According to Thompson, they phrase things differently.
“I’m left-handed and he’s right-handed,” Kyle said.
“Some stuff is mirrored,” Travis said. “It’s kind of opposite.”
Not only do they share their looks. These two sets of twins shared material things as well.
When they were in elementary school, Kyle and Travis shared a room until one of them was allowed to move into the guest bedroom.
“We used to have bunk beds,” Travis said.
Kyle was the one who moved out of their original room. Travis said Kyle just took the guest room, which was bigger.
“We shared most everything,” Travis said.
He said sharing wasn’t a “big deal” because they had the same friends and did the same things, so they were always together.
Nancy also said she didn’t think it was a big deal to share everything with Becky. But she would get annoyed when her parents would give the two of them one present for their birthday. There were times she wanted to shout “We’re two people!”
“Sometimes I don’t feel like an individual,” Nancy said.
Kyle and Travis said they lose individuality at times.
“It feels like I have two names,” Travis said.
The Smith twins said if someone were to call out their twin’s name, they would turn around to answer.
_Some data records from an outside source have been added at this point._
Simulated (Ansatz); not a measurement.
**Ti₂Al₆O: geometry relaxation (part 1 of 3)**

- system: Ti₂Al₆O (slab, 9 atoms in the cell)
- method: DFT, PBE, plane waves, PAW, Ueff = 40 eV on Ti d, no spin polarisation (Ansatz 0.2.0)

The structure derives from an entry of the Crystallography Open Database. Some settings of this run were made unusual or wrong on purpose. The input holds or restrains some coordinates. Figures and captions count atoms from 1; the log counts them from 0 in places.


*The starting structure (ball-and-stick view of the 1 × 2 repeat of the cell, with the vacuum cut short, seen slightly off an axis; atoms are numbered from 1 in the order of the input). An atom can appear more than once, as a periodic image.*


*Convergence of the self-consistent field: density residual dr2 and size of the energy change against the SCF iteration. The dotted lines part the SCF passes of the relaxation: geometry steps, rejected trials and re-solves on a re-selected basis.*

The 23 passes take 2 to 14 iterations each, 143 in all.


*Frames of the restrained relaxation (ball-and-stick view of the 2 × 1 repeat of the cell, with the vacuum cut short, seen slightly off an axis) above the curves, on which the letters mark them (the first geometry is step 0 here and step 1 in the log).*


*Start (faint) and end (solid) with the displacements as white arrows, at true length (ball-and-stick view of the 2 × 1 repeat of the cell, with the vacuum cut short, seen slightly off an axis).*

These twins said they take advantage of the fact that people can’t always distinguish between them.
One time in ninth grade, the Smith twins switched seats in a class. They said the teacher never noticed.
“She called me Kyle the whole class, and she called him Travis,” Travis said.
This teacher had assigned them seats across the room from each other because she could not tell them apart, according to Travis.
Nancy would play a similar game, but with Becky’s “serious” boyfriend in high school.
“I would pretend I was her to try to get information,” Nancy said.
She said they would refer to themselves as “partners in crime” when they were kids.
Nancy also would go to Becky’s classes in high school.
The Smith twins often do things at the same time, even when they’re not together.
One morning last year, after helping their parents move the day before, they both wake up to a wet bed. According to Travis, neither of them had wet the bed since they were eight.
“I think I really wet the bed,” Travis said he thought to himself that morning. At first, he tried to convince himself it was sweat, but realized it was urine.
Travis left his room to learn the same thing had happened to Kyle.
“It was pretty embarrassing,” Kyle said.
A connection exists between twins that doesn’t exist between other people, according to Nancy.
Nancy said her connection with her twin is different from the ones with her other siblings.
Their connection makes time apart more difficult for Nancy. According to Nancy, Becky got married in February, then moved to Russia for six months before coming back to the U.S. and transferring to Arizona State University.
“One day she was here with me and the next day she was eight hours away,” Nancy said. “It was extremely hard.”
Even though Becky is back in the country, Nancy said it is still difficult because they’re in different time zones.
“I can’t call her between classes,” she said.
They had always lived together, so the separation is tough.
Nancy said she does appreciate the time they have apart because it makes her treasure the time she does get to spend with Becky.
Nancy admitted she was selfish when she visited Becky in Russia.
“I wanted Becky all to myself,” Nancy said.
She and Becky’s husband had to sit down and talk about sharing Becky during Nancy’s 10-day visit.
The Smith twins have not been separated much.
According to Travis, the longest they’ve been apart was when Kyle went to summer school this past summer and Travis stayed home.
They aren’t too worried about the day they leave each other, though.
“We have to be separated someday,” Travis said.
Both sets of twins said they would like to live near each other once they settle down.
They enjoy being twins and having someone around.
“We don’t know what it’s like to not be a twin,” Travis said. “Always have someone around who’s your age.”
“It can be good sometimes and bad sometimes,” Kyle said.
However, the good outweighs the bad. According to Travis, it’s good 90 percent of the time.
Although they said they enjoy being twins, Kyle said he sometimes wishes he didn’t have a twin, but “it’s not that big of a deal.”
Nancy said she loves being a twin; Becky is her best friend and always has been.
“I couldn’t imagine it any other way,” Nancy said.